Thursday, September 25, 2008

The Culture of Missouri's Zion?

Thanks to Rod Dreher's Crunchy Con blog, I came across this description of Fort Wayne, by Amy Welborn, who really prefers her new home of Birmingham, Alabama, thank you very much. Here's a bit of it:

A story: The job Michael had up there was previously held by a fellow who, when he first had the job, commuted, in a way, on a weekly basis, from a town about two hours away. At one point he decided that this was silly and that he would just move to Fort Wayne. He and his family lasted a year and then went back to the university town where they had originally lived. He spoke of the parochialism of the area. I wondered if he was just being a snob. (Sorry, Jim!)

After about a year myself, I got it.

Although in a way, I still don’t get it.

I’ve visited most, if not all of the major cities in the Midwest. Trust me, Fort Wayne is…different. I don’t know how you characterize a town. I don’t know on what basis you can generalize or describe a gestalt, an identity for a collection of 250,000 people.

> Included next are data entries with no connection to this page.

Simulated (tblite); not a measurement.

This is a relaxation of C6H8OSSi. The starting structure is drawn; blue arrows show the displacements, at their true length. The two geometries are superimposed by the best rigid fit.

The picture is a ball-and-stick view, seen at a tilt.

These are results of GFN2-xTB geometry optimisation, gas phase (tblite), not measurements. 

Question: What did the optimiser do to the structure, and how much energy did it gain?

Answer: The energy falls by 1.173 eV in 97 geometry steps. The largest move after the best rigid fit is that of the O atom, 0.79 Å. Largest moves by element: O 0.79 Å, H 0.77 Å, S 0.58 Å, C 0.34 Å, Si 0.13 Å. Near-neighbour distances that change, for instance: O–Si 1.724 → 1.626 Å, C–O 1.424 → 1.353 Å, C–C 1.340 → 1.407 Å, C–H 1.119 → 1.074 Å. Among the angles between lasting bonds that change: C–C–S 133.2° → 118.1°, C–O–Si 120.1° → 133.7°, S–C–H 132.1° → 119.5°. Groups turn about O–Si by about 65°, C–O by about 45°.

I’ll try. There is just this very settled, inward-looking sensibility. From year to year (and we lived there 8), nothing much changed. A few more chain restaurants came into town, a couple left. Noises were made about downtown redevelopment, but nothing much happened (until this past year when a development centered on a new baseball stadium for the town’s AA team was constructed downtown - Harrison Square - I wish it well.) During the summer there are festivals in Headwaters Park, close to downtown, almost every week, but even they bear a certain stasis. I’ve been to GermanFest every year for seven years, and every single year, the 6 or 7 vendors of Teutonic Trinkets were arrayed in the exact same L-shaped arrangement on the west end of the grounds. Unchanging. Nothing new.

She goes on to describe it as a close-knit community where close-knit has come to be clannishness.

Now, Amy Welborn doesn't mention that Ft. Wayne is the Zion of "confessional Lutheranism" (I'm putting quotes around that, because I've known far too many great vicars from St. Louis who are 100% in accord with the Book of Concord to take "confessionalism" as something only in Ft. Wayne). Perhaps she doesn't know. Perhaps she's being polite. (Although a commenter on the blog did know and was not polite.) Mostly likely it was one of those unimportant facts about a different part of town and a different sub-community that no one she knew was curious about.

So here's my question, for any readers who might have spent time in Ft. Wayne (like, maybe, Josh?): does this description ring true? And if it does ring true, does it influence the environment at the Ft. Wayne Seminary? Is this part of the Ft. Wayne seminary culture? It would seem to me that any institution of higher education (whether traditional or modern in the approach to learning) would tend to mitigate these tendencies to parochialism. Does it? Or is what she calls parochialism a good thing? (One commenter on her blog argues exactly that.)

I'm genuinely asking, and I don't know the answers. I am curious. But I can't say that it would shock me if Amy Welborn's description was accurate.